Orchestrator
The orchestrator is the coordinating component of the distributed computing system.
Its role is to take large computational jobs, decompose them into many small, independent tasks, distribute those tasks across unreliable and heterogeneous agents, and reliably reassemble the results.
Unlike traditional centralized schedulers, the orchestrator is designed to operate in an environment where failure is normal and expected.
See also
- Architecture Overview
- Compute Agent
- Protocol
- Network Membership & Discovery
- Data Sources & Data Service
Role in the System
The orchestrator is responsible for global coordination, but not for execution.
It:
- Understands the structure of large jobs
- Splits jobs into tasks
- Assigns tasks to suitable agents
- Tracks task progress
- Handles failures and retries
It does not:
- Execute computation itself
- Assume agents are reliable
- Require global consensus
Design Goals
-
Fault tolerance by default
Node failures, disconnects, and slow responses are expected. -
Dynamic scheduling
Tasks are scheduled based on real-time node capabilities and availability. -
Eventual completion
Progress is asynchronous; correctness matters more than speed. -
Statelessness where possible
Orchestrators should be replaceable and restartable. -
Horizontal scalability
Multiple orchestrators may coexist without tight coordination.
Job Model
A job represents a large unit of work submitted by a user or system component.
A job:
- Is immutable once accepted
- Can be decomposed into smaller tasks
- Has clear completion criteria
- May include inputs as explicit tensors or as references to external data (see Data Sources)
Jobs may represent:
- Large numerical computations
- Training steps or epochs
- Evaluation or benchmarking workloads
Task Model
A task is the smallest schedulable unit of work.
Task properties:
- Bounded in time and memory
- Executable independently
- Retryable without side effects
- Inputs/outputs may be provided as URIs/handles (DataRefs) to minimize payload sizes
Tasks are designed to be:
- Idempotent
- Deterministic
- Stateless
This enables safe retries and redundant execution.
Job Decomposition
The orchestrator is responsible for transforming a job into a task graph.

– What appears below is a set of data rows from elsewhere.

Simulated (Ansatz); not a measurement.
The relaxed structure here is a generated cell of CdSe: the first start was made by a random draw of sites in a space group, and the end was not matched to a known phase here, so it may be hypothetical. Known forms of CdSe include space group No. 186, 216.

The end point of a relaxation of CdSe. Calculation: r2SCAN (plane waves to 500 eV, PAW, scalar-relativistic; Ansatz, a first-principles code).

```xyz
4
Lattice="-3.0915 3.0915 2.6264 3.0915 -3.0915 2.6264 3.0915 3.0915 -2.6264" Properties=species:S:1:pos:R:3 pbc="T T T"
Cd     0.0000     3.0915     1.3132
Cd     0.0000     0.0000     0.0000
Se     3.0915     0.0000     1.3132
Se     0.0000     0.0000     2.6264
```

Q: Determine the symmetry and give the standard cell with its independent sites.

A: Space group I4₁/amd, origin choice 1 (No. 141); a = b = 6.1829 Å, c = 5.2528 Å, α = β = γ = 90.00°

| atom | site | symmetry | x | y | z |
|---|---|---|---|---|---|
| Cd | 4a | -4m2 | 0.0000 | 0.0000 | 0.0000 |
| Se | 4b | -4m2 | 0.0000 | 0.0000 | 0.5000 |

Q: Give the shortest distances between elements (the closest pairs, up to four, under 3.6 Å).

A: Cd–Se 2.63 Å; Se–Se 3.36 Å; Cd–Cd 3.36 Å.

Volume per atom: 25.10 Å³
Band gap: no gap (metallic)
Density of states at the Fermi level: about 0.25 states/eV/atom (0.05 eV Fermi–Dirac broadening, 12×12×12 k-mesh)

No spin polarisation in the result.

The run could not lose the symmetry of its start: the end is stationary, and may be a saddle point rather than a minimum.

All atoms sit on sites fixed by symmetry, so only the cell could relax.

Characteristics of decomposition:
- Tasks are as small as practical
- Dependencies are explicit
- Partial results are allowed
The decomposition strategy is job-specific and may evolve over time.
Scheduling Strategy
Task assignment is capability-aware.
The orchestrator considers:
- Declared agent capabilities
- Current load and availability
- Historical reliability (optional)
- Data locality and access costs when tasks use DataRefs
There is no assumption of fairness or long-term assignment stability.
Failure Handling
Failures are handled at the task level.
The orchestrator may:
- Retry tasks on the same agent
- Reschedule tasks to different agents
- Execute tasks redundantly
The orchestrator never assumes a failure is permanent.
Result Collection
Results are collected asynchronously.
The orchestrator:
- Validates result structure
- Associates results with tasks
- Aggregates partial results
- Accepts large outputs as references and may stage or materialize selectively
Out-of-order and duplicate results are expected and handled gracefully.
Result Validation & Agent Health
To maintain reliability with permissionless participation, the orchestrator applies validation to results from untrusted agents:
- Perform lightweight checks (e.g., invariants, checksums, recompute on a smaller sample, or redundant execution) before accepting a result.
- Mark agents as “bugged” if they fail validation beyond a threshold; quarantine or remove them from scheduling.
- Prefer trusted agents for critical paths or when resources are scarce.
- When inputs are remote, prefer validation methods that fetch only sampled slices rather than full datasets.
Trust is a scheduling optimization, not a correctness assumption; untrusted agents remain usable under validation.
State Management
The orchestrator maintains minimal durable state:
- Job definitions
- Task status
- Partial results
State should be:
- Serializable
- Recoverable after restart
- Independent of specific agents
- Independent of specific storage providers; keep only handles/metadata for data references
Relationship to Compute Agents
The orchestrator treats all agents as:
- Ephemeral
- Untrusted
- Replaceable
Agents are never assumed to be:
- Always available
- Correct
- Unique
This assumption simplifies orchestration logic.
Relationship to Protocol
All interaction with agents happens through the gRPC protocol.
The orchestrator:
- Never bypasses the protocol
- Never relies on out-of-band coordination
- Uses explicit versioned APIs
This keeps coupling low and evolution manageable.
Relationship to Training & Inference
The orchestrator is workload-agnostic.
Training and inference systems express their needs by defining:
- Job structure
- Task decomposition
- Result aggregation logic
The orchestrator provides execution guarantees, not ML semantics.
What the Orchestrator Is Not
The orchestrator is not:
- A global consensus system
- A blockchain
- A cluster manager in the traditional sense
- A real-time scheduler
It prioritizes robustness and simplicity over optimal utilization.
Summary
The orchestrator is the system’s coordination brain, but not its executor.
By assuming unreliable nodes and embracing asynchrony, it enables large-scale computation to emerge from many small, voluntary contributions.
This design trades peak efficiency for resilience, openness, and scalability through participation.